Historic Detroit

Every building in Detroit has a story — we're here to share it

Belle Isle Casino (old)

"Meet me at the Casino."

For more than 20 years, year-round, those five words were included in almost every plan for get-togethers, picnics and romps in the snow on Belle Isle.

Among the earliest structures after Belle Isle opened as a park was its first casino, a wooden structure designed by the Detroit firm Donaldson & Meier, which opened in June 1887.

The casino was considered a model for the country at the time it was built. Recreation-seeking Detroiters could grab a bite to eat there, or seek some shade or dry ground in case of rain. Others relaxed with a good book or gathered to play cards under its roof.

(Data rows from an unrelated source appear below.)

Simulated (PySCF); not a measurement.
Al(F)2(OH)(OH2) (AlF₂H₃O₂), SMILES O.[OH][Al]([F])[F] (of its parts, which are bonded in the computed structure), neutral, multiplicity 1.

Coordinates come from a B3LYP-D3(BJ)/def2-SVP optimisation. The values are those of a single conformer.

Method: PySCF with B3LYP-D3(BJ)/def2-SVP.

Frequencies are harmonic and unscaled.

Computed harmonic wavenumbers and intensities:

"Through the heat and cold, in season and out of season, the casino has done service," the Detroit Free Press noted in 1908. "Were those old walls to speak, they could tell strange tales, for the people who found a shelter beneath the roof ... were gathered from all walks and conditions of life."

But the structure was made of wood and had already started to show its age by the turn of the century. And by 1900, Detroit had outgrown its quaint little casino, and talk began about replacing it with something newer, bigger and more grand.

In the spring of 1908, a new casino, designed by the firm Van Leyen & Schilling, opened just to the south of the old one. Parks commissioners looked at whether the old building could be disassembled and put back together again at another location in the park, but the cost was deemed too high. It was decided that the old landmark should be razed, and workers started bringing it down that March.

"To countless thousands, not only in Detroit bur throughout Michigan and the country at large, announcement that the old casino at Belle Isle is being demolished will be a source of sincere regret," the Free Press wrote as workers started taking leveling the building to "which so many fond memories cling."